Cambridge Engineering PhD student Huijiang Wang from the Bio-Inspired Robotics Laboratory (BIRL), Department of Engineering, won the Best Demo Award for his ‘Harmony Robot’ – a custom anthropomorphic hand attached to a robot arm, with its ‘fingers’ preset into a chord-hitting pose.
A separate research paper, published in the journal IEEE Transactions on Robotics, was also accepted as part of the award win.
Titled Human-robot cooperative piano playing with learning-based real-time music accompaniment, Huijiang and his co-authors Dr Xiaoping Zhang and Professor Fumiya Iida, present a collaborative robot that uses machine learning to predict the appropriate piano chord progressions based on a human’s piano playing. Experiments demonstrated a 93% accuracy rate and involved the robot learning chords inspired by pop music.

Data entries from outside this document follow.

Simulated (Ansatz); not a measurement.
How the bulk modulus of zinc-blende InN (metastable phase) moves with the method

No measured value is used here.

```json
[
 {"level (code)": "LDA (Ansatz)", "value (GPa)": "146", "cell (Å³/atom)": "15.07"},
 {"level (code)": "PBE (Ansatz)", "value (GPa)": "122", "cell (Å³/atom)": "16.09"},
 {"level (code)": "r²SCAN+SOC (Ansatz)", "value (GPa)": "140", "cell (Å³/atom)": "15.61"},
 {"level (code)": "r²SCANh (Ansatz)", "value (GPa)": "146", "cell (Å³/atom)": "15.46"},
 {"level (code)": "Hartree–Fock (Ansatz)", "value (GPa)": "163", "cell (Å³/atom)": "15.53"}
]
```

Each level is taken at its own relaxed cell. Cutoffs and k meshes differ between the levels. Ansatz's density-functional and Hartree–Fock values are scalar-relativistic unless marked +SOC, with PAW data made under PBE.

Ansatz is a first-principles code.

Meanwhile, a behaviour-adaptive controller enables seamless temporal synchronisation to take place, so that the collaborative robot can generate harmonic chord accompaniment for the human-played melody in real time. In effect, both human and robot are playing a duet.
The robotic setup involved the vertical movement of the custom anthropomorphic hand via a robot arm, enabling the piano keys to be struck. While a separate horizontal motion enabled chord switching to take place, thus expanding the expressive capabilities of the robot in piano-playing tasks.
“We have developed a musical robot that can play the piano alongside a human, creating good duets in real time,” said Huijiang Wang. “Our robot ‘listens’ to the melody the human plays and uses machine learning techniques to predict the next chords, ensuring the music stays harmonious.”
He added: “By using a special control system, the robot matches its timing with the human player, making the performance synchronised. We also have a system that checks how well the robot and human are playing together, ensuring high-quality collaboration.”
Future work is set to include enhancing the diversity of the robot-based music accompaniment by incorporating more chords and enhancing the dexterity of the anthropomorphic hand to enable its position and orientation to be adapted further – ideal for pressing a broader range of chords.
Professor Iida said: “With advancements in AI, we are now aiming to push the boundaries of robotics into emotionally aware scenarios, such as artistic and entertainment performances, where robots must be capable of capturing, interpreting and responding to the emotional cues of their human counterparts.
“Developing an improvisation algorithm capable of managing intensive computational resources – while preserving chord prediction accuracy – is also essential for future endeavours in this field.”
Funded by the European Union’s MSCA-ITN ‘SMART’ project, this study is positioned within the broader field of interactive robotics.
“Our research on the Harmony Robot advances the integration of soft robotics in creative and collaborative roles”, said Huijiang. “By leveraging cutting-edge machine learning and soft robotics, we aim to achieve seamless human-robot cooperation in the future, enabling robots to respond adaptively in dynamic, real-world scenarios.”